Text and data cleaning

semanticlayertools.cleaning.text.htmlTags(text)

Reformat html tags in text using replacement list..

Some specific html formating leads to confusion with sentence and token border detection. This method outputs the cleaned text using a replacement list.

Parameters:

text (str) – Input text

semanticlayertools.cleaning.text.lemmaSpacy(text)

Clean text using Spacy english language model.

A spacy doc is created using the text. For each token which is not a stopword and longer then 3 letters the lemma is returned in lowered form. For historical reasons, input can also be of the form text = list(“Actual text”), which sometimes results from data harvesting. In these cases only the first element is considered!

Parameters:

text (str) – Input text

semanticlayertools.cleaning.text.tokenize(text, languageModel=<spacy.lang.en.English object>, ngramRange=(1, 5), limitPOS=False, excludeStopWords=False, excludePunctuation=False, excludeNumerical=False, excludeNonAlphabetic=False, tokenMinLength=1, debug=False)

Tokenize the provided text using the specified Spacy language model.

Limit tokens to specific Parts-of-Speech by providing a list,e.g. limitPOS=[“NN”, “NNS”, “NNP”, “NNPS”, “JJ”, “JJR”, “JJS”]. Found ngrams are joined with the special character “#” (hash) which needs to be taken into account in later steps of processing pipelines.

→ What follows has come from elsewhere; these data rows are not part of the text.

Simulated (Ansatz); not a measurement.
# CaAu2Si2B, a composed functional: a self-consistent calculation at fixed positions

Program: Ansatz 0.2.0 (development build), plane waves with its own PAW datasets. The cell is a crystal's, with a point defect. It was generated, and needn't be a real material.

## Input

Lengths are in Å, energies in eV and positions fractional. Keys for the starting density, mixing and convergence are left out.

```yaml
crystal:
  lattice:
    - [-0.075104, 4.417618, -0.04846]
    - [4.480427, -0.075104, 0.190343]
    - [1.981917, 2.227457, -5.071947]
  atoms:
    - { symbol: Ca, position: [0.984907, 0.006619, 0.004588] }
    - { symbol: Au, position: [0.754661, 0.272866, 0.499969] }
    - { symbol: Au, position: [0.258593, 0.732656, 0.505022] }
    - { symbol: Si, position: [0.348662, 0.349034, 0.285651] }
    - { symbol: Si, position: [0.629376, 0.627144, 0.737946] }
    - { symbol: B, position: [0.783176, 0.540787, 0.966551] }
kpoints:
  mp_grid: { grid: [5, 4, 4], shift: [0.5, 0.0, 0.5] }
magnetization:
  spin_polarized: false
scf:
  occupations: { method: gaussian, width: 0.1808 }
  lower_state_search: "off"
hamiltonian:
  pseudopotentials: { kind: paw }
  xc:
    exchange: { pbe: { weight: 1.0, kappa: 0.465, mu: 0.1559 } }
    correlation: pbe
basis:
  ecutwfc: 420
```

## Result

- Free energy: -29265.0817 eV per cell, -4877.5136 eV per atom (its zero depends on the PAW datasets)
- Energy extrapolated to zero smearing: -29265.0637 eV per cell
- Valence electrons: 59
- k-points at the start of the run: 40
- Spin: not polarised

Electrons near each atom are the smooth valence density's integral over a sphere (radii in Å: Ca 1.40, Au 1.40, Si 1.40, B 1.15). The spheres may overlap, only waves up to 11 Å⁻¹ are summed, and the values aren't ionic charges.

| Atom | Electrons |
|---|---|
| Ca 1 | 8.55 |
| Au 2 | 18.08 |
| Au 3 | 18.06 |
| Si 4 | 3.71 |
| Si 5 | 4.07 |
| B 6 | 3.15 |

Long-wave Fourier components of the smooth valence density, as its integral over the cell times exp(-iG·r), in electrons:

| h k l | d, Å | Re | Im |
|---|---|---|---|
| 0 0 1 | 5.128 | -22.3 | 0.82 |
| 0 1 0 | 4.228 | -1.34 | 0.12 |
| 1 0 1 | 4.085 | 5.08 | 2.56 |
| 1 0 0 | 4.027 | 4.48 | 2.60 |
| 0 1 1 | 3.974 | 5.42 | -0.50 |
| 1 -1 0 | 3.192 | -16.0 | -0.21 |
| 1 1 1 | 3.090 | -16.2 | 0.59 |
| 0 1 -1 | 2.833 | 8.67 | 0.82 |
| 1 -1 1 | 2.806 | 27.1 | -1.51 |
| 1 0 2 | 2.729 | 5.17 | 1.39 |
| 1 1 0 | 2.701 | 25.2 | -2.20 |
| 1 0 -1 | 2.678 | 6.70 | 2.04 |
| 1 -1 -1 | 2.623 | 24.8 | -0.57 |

Exclude stop words by setting excludeStopWords=True.

Parameters:
  • languageModel (class:spacy.nlp) – The Spacy language model used for tokenizing.

  • ngramRange (tuple) – Range of ngrams to be returned, default 1- to 5-gram.

  • limitPOS (bool list) – Limit returned tokens to specific Parts of Speech.

  • excludeStopWords (bool) – Exclude stop words from returned tokens.

  • tokenMinLength (int) – Set minimal length of returned token.